A ‘Stand Against Racism’
Community members show support for diversity
Monday afternoon, two local groups, the Marshalltown YMCA-YWCA and Not In Our Town, joined forces to co-sponsor a public solidarity event called Stand Against Racism, held on the Marshall County Courthouse lawn.
Marshalltown Mayor Jim Lowrance proclaimed the day as “Stand Against Racism Day.”
NIOT Chairman Jeff Hutton told those assembled — a group ranging from small children, to senior citizens, students, members of law enforcement and business owners — that the issue is to not just tolerate others, but to embrace one another.
“We’re more alike than we are different,” Hutton said.
YWCA Board Chair Samantha Vance said Marshalltown’s Y has been an active participant in the Y’s Stand Against Racism national campaign, which is aimed at empowering women, standing up for social justice and eliminating racism.
“These events are powerful statements that remind us about injustices,” Vance said.
Three pupils from Marshalltown High School recited poetry reflective of the struggles various cultures have endured through the years.
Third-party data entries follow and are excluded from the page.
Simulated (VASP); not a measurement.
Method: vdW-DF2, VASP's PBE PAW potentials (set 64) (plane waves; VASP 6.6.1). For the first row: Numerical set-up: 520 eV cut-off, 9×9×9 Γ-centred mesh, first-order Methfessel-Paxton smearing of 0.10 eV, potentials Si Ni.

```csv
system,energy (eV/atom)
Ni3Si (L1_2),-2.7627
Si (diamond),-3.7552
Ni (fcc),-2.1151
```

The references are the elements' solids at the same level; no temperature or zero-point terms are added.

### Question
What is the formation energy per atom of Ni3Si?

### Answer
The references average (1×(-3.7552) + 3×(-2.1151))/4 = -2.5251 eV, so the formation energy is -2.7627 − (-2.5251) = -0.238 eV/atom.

Brandon Avalos, a junior, and member of Al Exito, recited the poem “I Am Joaquin” by Rodolfo “Corky” Gonzales, which was written in the 1960s about the struggles for economic and social justice for the Chicano people.
Avalos said he chose to read that particular poem because “it showed how in a large society, there’s still discrimination, but one day, we will all be united.”
Freshman Ma Tway recited a poem entitled “Watch Out,” written by Maung Maung, who was once the president of Burma. It’s theme, Tway said, is reflective of her own life experiences.
“I come from a refugee camp in Thailand, and that is what the poem presented,” she said. “Marshalltown is a really good place, and I love the diversity and how helpful people are to us here.”
The final poetry reading was done by sophomore Phoebe Osgood, who read Martin Luther King’s “I Have a Dream” speech.
“I think [the speech] still speaks very strongly today,” Osgood said.
The students had a little over a week to practice and learn their speeches.
“We looked for pieces that were inspiring to their cultures,” said Jocelyn Frohwein, instructor at MHS. “We wanted to participate in this, because when people get together to support each other, we’re stronger; I’m always about building community.”